Appeal from that part of an order of the Supreme Court at Special Term (Klein, J.), entered January 31, 1985 in Ulster County, which, inter alia, denied plaintiff’s motion for summary judgment on the complaint.
Plaintiff and defendants entered into a management contract whereby plaintiff was to supervise the construction of a project on lands owned by defendant Valley View Development Corporation (Valley View). Pursuant to the contract, Valley View made a deposit of $6,650 with plaintiff, which deposit was to be held in escrow and returned to plaintiff at the end of the agreement. Thereafter, the parties entered into a termination agreement rescinding the management contract. Valley View agreed therein to pay to plaintiff two installments of $6,650 each. When the second such payment was not remitted, plaintiff commenced the instant suit for a breach of contract and thereafter moved for summary judgment on the complaint. Special Term denied the motion, holding that since the termination agreement was silent as to the disposition of the escrow funds held by plaintiff, an issue of fact existed as to whether those funds were allocable to the payment sued upon. We now reverse.
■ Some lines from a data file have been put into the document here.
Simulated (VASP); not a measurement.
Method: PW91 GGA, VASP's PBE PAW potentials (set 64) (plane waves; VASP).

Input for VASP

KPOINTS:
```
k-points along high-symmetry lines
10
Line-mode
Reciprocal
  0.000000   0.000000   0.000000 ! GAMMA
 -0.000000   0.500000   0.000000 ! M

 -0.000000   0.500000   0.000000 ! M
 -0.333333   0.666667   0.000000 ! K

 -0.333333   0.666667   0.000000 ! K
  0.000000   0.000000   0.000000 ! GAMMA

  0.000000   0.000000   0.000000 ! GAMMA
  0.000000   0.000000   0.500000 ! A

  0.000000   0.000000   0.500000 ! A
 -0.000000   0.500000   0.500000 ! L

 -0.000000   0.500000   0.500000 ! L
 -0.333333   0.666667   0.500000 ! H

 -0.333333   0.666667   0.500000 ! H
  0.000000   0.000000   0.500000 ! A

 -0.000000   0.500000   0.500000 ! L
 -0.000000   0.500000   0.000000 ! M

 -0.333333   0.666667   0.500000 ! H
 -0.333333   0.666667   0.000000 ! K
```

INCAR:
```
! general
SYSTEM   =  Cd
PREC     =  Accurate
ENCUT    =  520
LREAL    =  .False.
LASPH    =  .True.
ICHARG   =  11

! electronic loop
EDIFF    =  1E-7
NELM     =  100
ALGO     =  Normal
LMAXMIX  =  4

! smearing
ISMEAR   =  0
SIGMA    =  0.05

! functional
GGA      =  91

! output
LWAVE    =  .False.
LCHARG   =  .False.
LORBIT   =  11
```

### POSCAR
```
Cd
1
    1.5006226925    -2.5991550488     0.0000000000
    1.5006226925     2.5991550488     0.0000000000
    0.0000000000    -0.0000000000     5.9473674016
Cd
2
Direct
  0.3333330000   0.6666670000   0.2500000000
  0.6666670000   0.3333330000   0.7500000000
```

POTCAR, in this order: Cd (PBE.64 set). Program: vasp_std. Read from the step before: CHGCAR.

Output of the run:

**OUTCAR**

When a contract is terminated in the course of performance, any claim which either party may have had regarding any outstanding obligation thereunder is annulled unless it is
*1002expressly or impliedly reserved in the rescission agreement (Eames Vacuum Brake Co. v Prosser, 157 NY 289, 295-296; McCreery v Day, 119 NY 1, 5; 22 NY Jur 2d, Contracts, § 434, at 356). Generally, the agreement of rescission operates as an accord and satisfaction of the prior covenants (McCreery v Day, supra, p 9). Whether the termination agreement here discharged plaintiffs obligation under the management contract to return the escrow funds involves a question of intention to be ascertained from all of the circumstances (see, Mallad Constr. Corp. v County Fed. Sav. & Loan Assn., 32 NY2d 285, 290). Since the parties did not submit parol evidence relevant to the resolution of this issue, Special Term was presented with a question of law regarding such intention which should have properly been determined on the motion for summary judgment through an examination of the four corners of the termination agreement (supra, at pp 288, 290-291). An examination of that document shows that the parties did not expressly or impliedly reserve defendants’ claim. The escrow funds are not mentioned in the termination agreement and the provision for the payment of two installments of $6,650 to plaintiff represented a monthly fee then due and owing and a termination fee. Accordingly, plaintiffs motion for summary judgment on the termination agreement should have been granted.
Order modified, on the law, with costs to plaintiff, by reversing so much thereof as denied plaintiffs motion for summary judgment on the complaint; motion granted and summary judgment awarded to plaintiff on the complaint; and, as so modified, affirmed. Main, J. P., Mikoll, Yesawich, Jr., and Levine, JJ., concur.